Indian stock markets traded into the positive throughout today's session. The indices began on a firm note and buying activity intensified in the subsequent hours propelling the indices higher. This momentum was sustained in the final trading hour as well and the indices closed well above the dotted line. While the BSE-Sensex closed higher by around 346 points (up 2%), the NSE-Nifty closed higher by around 117 points (up 2%). The BSE Mid cap and the BSE Small cap also did well to notch gains of 2% each. Gains were largely seen in banking and oil & gas stocks.
As regards global markets, Asian indices closed mixed today while European indices have opened in the green. The rupee was trading at Rs 50.86 to the dollar at the time of writing.

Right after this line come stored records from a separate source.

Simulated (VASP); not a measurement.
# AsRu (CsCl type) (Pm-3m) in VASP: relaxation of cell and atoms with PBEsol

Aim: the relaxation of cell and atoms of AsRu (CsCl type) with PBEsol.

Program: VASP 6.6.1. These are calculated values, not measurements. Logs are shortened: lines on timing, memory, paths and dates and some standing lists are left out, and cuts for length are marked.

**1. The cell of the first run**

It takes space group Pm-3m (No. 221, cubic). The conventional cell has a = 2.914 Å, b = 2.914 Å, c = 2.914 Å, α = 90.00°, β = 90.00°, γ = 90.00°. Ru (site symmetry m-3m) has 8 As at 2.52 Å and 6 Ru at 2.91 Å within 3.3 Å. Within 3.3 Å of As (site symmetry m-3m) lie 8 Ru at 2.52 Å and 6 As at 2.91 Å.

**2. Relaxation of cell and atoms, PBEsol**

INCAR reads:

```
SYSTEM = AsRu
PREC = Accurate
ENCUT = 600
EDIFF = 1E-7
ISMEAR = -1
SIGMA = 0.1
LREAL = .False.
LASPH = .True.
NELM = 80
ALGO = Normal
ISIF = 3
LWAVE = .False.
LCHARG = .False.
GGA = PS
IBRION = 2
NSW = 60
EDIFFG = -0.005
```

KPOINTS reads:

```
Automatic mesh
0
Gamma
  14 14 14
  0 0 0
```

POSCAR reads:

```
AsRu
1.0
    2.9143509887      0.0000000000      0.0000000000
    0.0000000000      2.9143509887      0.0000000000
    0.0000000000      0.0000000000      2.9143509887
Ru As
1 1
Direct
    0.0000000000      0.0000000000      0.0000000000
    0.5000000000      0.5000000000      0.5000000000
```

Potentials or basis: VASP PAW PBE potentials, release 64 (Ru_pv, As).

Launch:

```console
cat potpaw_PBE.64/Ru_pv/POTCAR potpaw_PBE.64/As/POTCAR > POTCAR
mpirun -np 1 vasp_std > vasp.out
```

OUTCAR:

Power stocks closed firm today with the key gainers being Neyveli Lignite, Tata Power and Power Grid Corporation. As per a leading business daily, National Thermal Power Corporation (NTPC) is looking to invest over Rs 170 bn in two power projects. These projects are to be set up in Maharashtra and would have a total generation capacity of 2,640 MW. Investment approval has been given for the Mouda Super Thermal Power Project having two units of 660 MW each. The project has an estimated cost of around Rs 79 bn. The other project - Solapur Super Thermal Power Project - also has two units of 660 MW each with an estimated cost of around Rs 94 bn. It must be noted that NTPC had capacity of 36,014 MW at the end of December 2011 and is targeting capacity addition of 4,320 MW in FY12. While the company has coal linkages for 9 new projects with a total capacity of 10,920 MW and a gas supply agreement for 14.5 MMSCMD of gas, fuel supplies remain a hindrance to growth. In order to meet some of its future fuel requirements, the company is looking to produce 45 m tonne of coal from its own mines by 2017. The Ministry of Coal will reallocate the five cancelled coal blocks to the company on which it has incurred Rs 5.6 bn as development costs. The stock closed marginally into the positive.
As per a leading business daily, the fiscal deficit during April 2011 to February 2012 was Rs 4.94 trillion. This is 94.6% of the revised target for FY12. During the same period in the last fiscal year, the deficit was 68.6% of the budgeted target. Net tax receipts were Rs 4.94 trillion and total expenditure was Rs 11.07 trillion during the April-February period. The government in recent times has been under pressure to lower its fiscal deficit as various forms of subsidy has wreaked havoc on its finances. The Reserve Bank of India (RBI) is also of the view that while it has resorted to monetary tools to lower inflation, the government will have to take efforts to bolster the supply side by removing various infrastructural bottlenecks. It must be noted that in the recent Budget, the government revised up the fiscal deficit target for FY12 to 5.9% of GDP from 4.6% projected earlier.